Comments by central bankers were moving markets on Monday.
ECB President Mario Draghi and his US counterpart Janet Yellen both spoke at their annual gathering at Jackson Hole in the United States.
As a result of Draghi’s speech the euro to fell to its lowest against the dollar in nearly one year and eurozone shares and government bonds rowse.
Draghi said the ECB was ready to use all the tools at its disposal to lift eurozone inflation if it continued to drop.
That immediately had investors thinking of money printing – quantitative easing (QE) to give it its technical name – to stimulate the economy, avoid deflation and stop the eurozone falling into the kind of long-term economic stagnation that Japan has suffered.
But Draghi seems still to be in wait-and-see mode, pointing out that most of the factors that have pulled down prices appear to be temporary.
Before embarking on QE, the ECB wants to assess the effectiveness of its new targeted loans to commercial banks which are intended to get them lending more to businesses and individuals.
Eurozone consumer prices grew 0.4 percent in July and are expected to post 0.3 percent growth in August. The ECB’s target is just below 2.0 percent.
Growth not austerity
Analysts have commented that Draghi’s landmark speech on Friday did mark a major shift in ECB policy away from a focus on austerity towards reviving growth.
He said it would be “helpful for the overall stance of policy” if fiscal policy could play a greater role alongside the ECB’s monetary policy, adding “and I believe there is scope for this”.
Up till now the ECB has supported the German-style fiscal austerity that has been in place since the outbreak of the eurozone crisis. Draghi now seems to be positioning himself closer to France and Italy’s call for fiscal stimulus.
“It’s an enormous change,” said ING economist Carsten Brzeski.

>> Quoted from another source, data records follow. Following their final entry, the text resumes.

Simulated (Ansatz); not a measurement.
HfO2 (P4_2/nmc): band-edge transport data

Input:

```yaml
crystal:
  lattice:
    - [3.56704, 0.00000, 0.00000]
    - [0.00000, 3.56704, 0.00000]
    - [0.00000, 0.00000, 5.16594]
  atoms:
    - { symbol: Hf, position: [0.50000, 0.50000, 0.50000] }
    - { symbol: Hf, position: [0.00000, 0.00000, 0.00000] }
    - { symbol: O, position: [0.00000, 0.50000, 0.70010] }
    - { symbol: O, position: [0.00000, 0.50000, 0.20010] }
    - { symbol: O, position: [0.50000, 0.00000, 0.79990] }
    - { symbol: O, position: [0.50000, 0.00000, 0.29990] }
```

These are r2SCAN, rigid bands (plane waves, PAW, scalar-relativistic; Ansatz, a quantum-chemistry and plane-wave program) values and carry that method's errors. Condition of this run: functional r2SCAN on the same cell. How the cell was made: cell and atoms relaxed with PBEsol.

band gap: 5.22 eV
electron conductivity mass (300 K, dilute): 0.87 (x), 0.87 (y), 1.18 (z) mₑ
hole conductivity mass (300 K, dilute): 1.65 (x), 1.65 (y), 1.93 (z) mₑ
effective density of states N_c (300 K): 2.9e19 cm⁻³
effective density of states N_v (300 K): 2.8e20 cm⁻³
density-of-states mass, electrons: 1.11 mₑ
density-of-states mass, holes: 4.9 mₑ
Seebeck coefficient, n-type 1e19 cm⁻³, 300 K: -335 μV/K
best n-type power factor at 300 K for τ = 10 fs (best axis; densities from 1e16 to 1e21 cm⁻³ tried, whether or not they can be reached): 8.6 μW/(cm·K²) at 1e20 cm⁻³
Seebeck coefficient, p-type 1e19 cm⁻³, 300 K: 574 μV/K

“It is admitting that the recovery might not come, that the eurozone’s problems go beyond structural reforms and austerity measures. It might be a U-turn for how the ECB looks at fiscal policy but not so much for how it looks at monetary policy.”
The Federal Reserve should move cautiously in deciding when to raise interest rates given the US labour market remains bruised from the Great Recession, Fed Chair Janet Yellen said in her keynote speech at the Fed’s annual central bank conference.
She was speaking amid calls from policy hawks for a near-term interest rate hike.
Yellen laid out in detail why she feels the unemployment rate alone is inadequate to evaluate the strength of the jobs market and why the central bank needs to step gingerly.
Yellen stood by her view that significant slack remains in the US economy, even as she nodded to the counter-arguments of some of her colleagues who feel labour markets are tighter than she believes and inflation a risk.
“There is no simple recipe for appropriate policy,” she said, arguing for a “pragmatic” approach that focuses on incoming data without committing to a preset policy path.
Ahead of her comments, a number of top Fed officials have been pressing their case for an early hike in benchmark rates, which the US central bank has held near zero since December 2008.
Determining the degree of labour market slack has become the central debate at the Fed. Yellen wants to be sure employment has recovered as fully as possible before raising rates.
In contrast, the inflation “hawks” worry that more months of near-zero rates will cause inflation or possible asset bubbles.